You're reading: Investigators, ex-official launch two new investigations against Poroshenko

Just 2.5 months after he left office, former President Petro Poroshenko’s summer is taking a turn for the worse.

On Aug. 5, the State Investigations Bureau initiated its 12th criminal investigation against the former president. This time, it is related to his weeklong Christmas vacation on a private island in the Maldives on Jan. 2-8, 2018.

Poroshenko reportedly paid $500,000 for the trip on a private jet and hotel stay for his family of 10 under false names, Radio Free Europe/Radio Liberty’s investigative team Schemes reported in January 2018.
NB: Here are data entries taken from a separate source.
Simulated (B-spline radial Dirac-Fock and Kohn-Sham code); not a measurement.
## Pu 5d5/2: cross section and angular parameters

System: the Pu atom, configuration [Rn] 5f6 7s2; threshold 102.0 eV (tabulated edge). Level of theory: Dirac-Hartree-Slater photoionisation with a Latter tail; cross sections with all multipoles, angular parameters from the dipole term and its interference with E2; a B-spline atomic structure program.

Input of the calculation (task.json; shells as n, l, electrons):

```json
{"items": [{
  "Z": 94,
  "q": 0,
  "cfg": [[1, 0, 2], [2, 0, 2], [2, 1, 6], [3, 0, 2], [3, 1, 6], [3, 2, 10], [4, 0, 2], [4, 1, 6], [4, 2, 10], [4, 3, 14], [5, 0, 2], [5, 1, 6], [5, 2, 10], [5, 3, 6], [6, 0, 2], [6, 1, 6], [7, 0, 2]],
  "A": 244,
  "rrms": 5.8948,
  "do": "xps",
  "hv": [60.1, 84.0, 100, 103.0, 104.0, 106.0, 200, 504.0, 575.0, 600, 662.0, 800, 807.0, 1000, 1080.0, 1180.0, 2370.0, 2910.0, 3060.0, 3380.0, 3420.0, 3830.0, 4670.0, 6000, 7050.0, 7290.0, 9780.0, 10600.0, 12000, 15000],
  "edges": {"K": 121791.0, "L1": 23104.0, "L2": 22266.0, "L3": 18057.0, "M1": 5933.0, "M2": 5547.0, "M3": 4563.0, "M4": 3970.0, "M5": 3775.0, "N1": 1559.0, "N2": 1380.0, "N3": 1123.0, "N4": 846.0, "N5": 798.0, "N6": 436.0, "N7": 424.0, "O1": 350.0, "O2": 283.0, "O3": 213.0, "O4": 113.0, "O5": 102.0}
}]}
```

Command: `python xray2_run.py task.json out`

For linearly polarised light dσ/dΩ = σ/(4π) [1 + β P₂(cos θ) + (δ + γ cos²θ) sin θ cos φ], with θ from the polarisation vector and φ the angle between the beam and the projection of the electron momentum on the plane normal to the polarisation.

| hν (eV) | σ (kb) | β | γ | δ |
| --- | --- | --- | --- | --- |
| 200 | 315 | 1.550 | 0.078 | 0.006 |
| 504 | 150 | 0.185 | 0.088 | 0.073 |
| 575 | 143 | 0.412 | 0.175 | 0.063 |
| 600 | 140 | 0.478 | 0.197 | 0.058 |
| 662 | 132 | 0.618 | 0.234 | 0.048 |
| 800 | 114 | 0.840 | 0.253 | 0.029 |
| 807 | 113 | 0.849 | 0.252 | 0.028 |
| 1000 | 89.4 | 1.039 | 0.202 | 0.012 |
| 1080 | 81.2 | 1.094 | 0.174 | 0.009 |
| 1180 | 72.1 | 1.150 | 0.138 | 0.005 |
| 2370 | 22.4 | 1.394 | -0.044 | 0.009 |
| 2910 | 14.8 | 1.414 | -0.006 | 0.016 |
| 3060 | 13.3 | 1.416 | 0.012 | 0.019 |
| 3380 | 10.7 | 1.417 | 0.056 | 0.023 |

The former president allegedly used the name “Mr. Petro Incognito (Ukraine)” for the guest list of the nearly $50,000-a-night Cheval Blanc Randheli resort. At the time, the average monthly salary in Ukraine was $248, according to the State Statistic Service, and soldiers continued to die in the war with Russia.

Investigators from the State Investigations Bureau will now seek to determine whether Poroshenko illegally crossed the state border of Ukraine and used deliberately forged documents.

Poroshenko’s European Solidarity party said in a statement that, whenever Poroshenko crossed the Ukrainian border, he did so in compliance with the law.

“Fake documents exist only in their sick imagination,” the party said of Poroshenko’s accuser and the investigators.

Latest case

Like most of the other 11 investigations, this one was initiated by Andriy Portnov, former deputy chief of staff under ousted ex-President Viktor Yanukovych.

Read More: After leaving office, Poroshenko faces criminal investigations

Portnov alleges that the investigation will help to reveal even larger-scale evidence of theft by Poroshenko and his allies and identify previously unknown assets.

“We look forward to witnessing active investigative actions, interrogations and court decisions,” Portnov wrote on Facebook.

A spokesperson for Poroshenko could not be reached for comment. The former president denied all the previous allegations against him in a recent interview with the Ukrainska Pravda news site.

All the investigations emanating from Portnov are politically motivated, he said. Even some of the former president’s critics agree with that assessment.

Panama

An experienced lawyer, Portnov has openly stated that his goal is to see Poroshenko behind bars. He regularly publishes new information about the investigations against the former president on his social media accounts and his Telegram messenger channel.

Officially, he should not have access to the kind of information he publishes.

On Aug. 6, Portnov made another scandalous announcement on Facebook, publishing what he claimed were the first results of an investigation into Poroshenko’s financial activities in Panama, a well-known tax haven in Central America.

According to him, the Special Prosecutor of the Republic of Panama had opened a criminal case investigating “crimes against the economic order in the form of laundering criminal proceeds.” A month earlier, Portnov initiated the case with his own written affidavit, he said.

Portnov also published a document from Panama’s accusatorial penal system. It did not name Poroshenko, but was addressed to Ukraine and indicated that an investigation had been opened. The Kyiv Post could not independently authenticate the document.

Portnov alleged Poroshenko and his ‘inner circle’ used Panama to conceal criminal proceeds, assets, and property; to evade taxes in Ukraine; and to launder funds stolen from the Ukrainian state.

“We know for sure that (Poroshenko’s) financial and commercial offshore transactions took place on the most tragic days marked by the deaths of Ukrainians,” he wrote on Facebook.

The European Solidarity party stated that Poroshenko has no companies in Panama. It also noted that Panamanian law criminalizes lying under oath —”specifically for those like Portnov,” it said in statement.

Portnov declined to comment to the Kyiv Post.